The latest from the Crypto Boy camp

Alleged crypto mega-swindler Sam Bankman-Fried doesn't have a blog. But as long as the New York Times is publishing, he doesn't need one.

Today that paper continues its practice of presenting SBF's case for him. The latest story airs the grievances that Crypto Boy and his parents have against Sullivan & Cromwell, the big bucks New York law firm that represented the FTX crypto exchange before it imploded. These days that firm is also profiting handsomely off FTX's bankruptcy while seemingly ratting the Bankman clan out to prosecutors at every turn.

Part of Bankman-Fried's defense in his criminal trial may be that the law firm told him that what he was doing was okay. Somebody on his defense team has leaked to the Times a legal memo that his parents' fellow law prof and good buddy, William Simon, wrote, concluding that the law firm may have done wrong. The Times is happy to print part of that, just as it has been gleefully printing SBF's unpublished blog tweets, the dirt he wanted to dish on his ex-girlfreind, and seemingly anything else he wants to feed them, directly or indirectly, from his jail cell.

Now, don't get me wrong, I have no use for Sullivan & Cromwell generally, or the part it played in this scandal particularly. And SBF isn't the only one ticked off at that firm over its dubious roles; plenty of swindled investors and depositors are mightily unhappy with them as well. But the way the Times acts as Crypto Boy's mouthpiece, as thinly disguised as it is, is depressing. Trying one's case in the media is always a dirty practice. Being the news organization that plays along for clicks isn't the high road, either.

Meanwhile, this week the creditors of the cypto exchange have started coming after Crypto Mom and Dad, Bankman and Fried, demanding that they pay back tens of millions in cash and goodies on which they were feasting before the crypto dupes caught on to the scam. If the creditors' efforts are fruitful, the old folks will have to live off their law professor pensions and Social Security. Their sweet trips to the Bahamas are over – if they're lucky, they'll get the occasional afternoon enjoying an ice cream cone on the Santa Cruz boardwalk. Oh well, it beats where their boy is going.

And golly: Some of the customers' stolen money was "donated" to Stanford University. Why am I not surprised? But hey, now that they've been caught, the Stanford suits are giving it back. That place is a real model of ethics, I tell ya.

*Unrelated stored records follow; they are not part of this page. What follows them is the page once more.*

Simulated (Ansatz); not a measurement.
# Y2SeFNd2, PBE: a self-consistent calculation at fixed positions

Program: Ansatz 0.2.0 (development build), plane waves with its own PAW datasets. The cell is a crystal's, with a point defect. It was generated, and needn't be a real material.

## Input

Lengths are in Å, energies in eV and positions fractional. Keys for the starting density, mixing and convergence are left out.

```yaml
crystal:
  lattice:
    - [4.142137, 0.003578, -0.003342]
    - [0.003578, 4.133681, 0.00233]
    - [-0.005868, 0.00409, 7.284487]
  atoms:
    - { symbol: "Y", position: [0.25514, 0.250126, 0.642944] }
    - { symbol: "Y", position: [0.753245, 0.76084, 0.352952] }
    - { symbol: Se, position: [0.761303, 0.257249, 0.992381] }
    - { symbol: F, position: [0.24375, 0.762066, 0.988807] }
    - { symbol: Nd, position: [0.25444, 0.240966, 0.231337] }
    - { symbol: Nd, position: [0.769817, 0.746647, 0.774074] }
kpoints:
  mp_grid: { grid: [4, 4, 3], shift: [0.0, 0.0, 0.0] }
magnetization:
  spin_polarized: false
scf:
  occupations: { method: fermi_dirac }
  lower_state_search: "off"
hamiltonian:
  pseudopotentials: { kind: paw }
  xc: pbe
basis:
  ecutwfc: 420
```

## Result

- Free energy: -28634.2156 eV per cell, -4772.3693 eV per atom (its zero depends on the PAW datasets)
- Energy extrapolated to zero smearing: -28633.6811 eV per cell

What a sorry disgrace all around. I still can't believe I sang to Sam at his parents' house in the faculty ghetto when he was in diapers. I should have taken a picture for posterity.


  1. If only you had the photo, you could have sold ownership shares in the photo as NFTs two years ago, and made a fortune in crypto.

  2. If you can't eat the slime, don't commit the crime...

  3. Sammy boy’s team isn’t the only outfit that uses the Times to get it’s story out. I suspect some agencies in DC have a pipe line to the paper.